The systems and methods for predictive learning of physical interaction dynamics using visuo-impedance representations (the “method”) may comprise the following: a multi-modal sensor data from a robotic system; encoding and a fusion of the multi-modal sensor data into a unified latent representation of the system's state; training a predictor network to predict a future latent representation of the system's state from a current latent representation; and applying a temporal smoothness regularization term in a training cost function.

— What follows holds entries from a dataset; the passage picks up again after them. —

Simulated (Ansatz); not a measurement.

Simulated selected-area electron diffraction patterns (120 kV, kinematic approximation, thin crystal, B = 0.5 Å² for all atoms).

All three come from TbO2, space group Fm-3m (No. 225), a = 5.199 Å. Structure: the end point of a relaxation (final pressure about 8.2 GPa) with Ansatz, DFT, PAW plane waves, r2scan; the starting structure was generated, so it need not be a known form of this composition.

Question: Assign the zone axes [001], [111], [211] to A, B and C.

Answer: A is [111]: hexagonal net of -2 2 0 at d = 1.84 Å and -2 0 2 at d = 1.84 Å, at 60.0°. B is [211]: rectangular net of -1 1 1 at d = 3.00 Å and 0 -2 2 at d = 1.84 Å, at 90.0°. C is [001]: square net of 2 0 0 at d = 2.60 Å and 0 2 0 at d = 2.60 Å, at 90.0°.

FIG. 6 illustrates an exemplary system architecture of the invention. Furthermore, FIG. 6 illustrates what is comprised in a robot hardware 602 which may include without limitation of one or more, one or more joint torque sensors, one or more F/T sensor readings, one or more gripper force, one or more gripper finger width, and a device capable of taking photos or videos.
The robot hardware 602 may be utilized to capture data at the time t 604. Data at the time t 604 may comprise of the following data: spatial force, spatial impedance, joint torques, joint impedance, joint angles, end effector pose, gripper force, and a camera frame.
Furthermore, FIG. 6 illustrates how the data at the time t 604 may be input into a Vision Transformer (ViT) 606 to produce visual data and any other data may be input into a Multi Layer Perception (MLP) 608. Furthermore, FIG. 6 further illustrates a Fusion Mechanism FiLM 610 that may fuse the visual data and other data within data at the time of t 604. This fused data may be input into a predictive model 612 that may generate future latent representations.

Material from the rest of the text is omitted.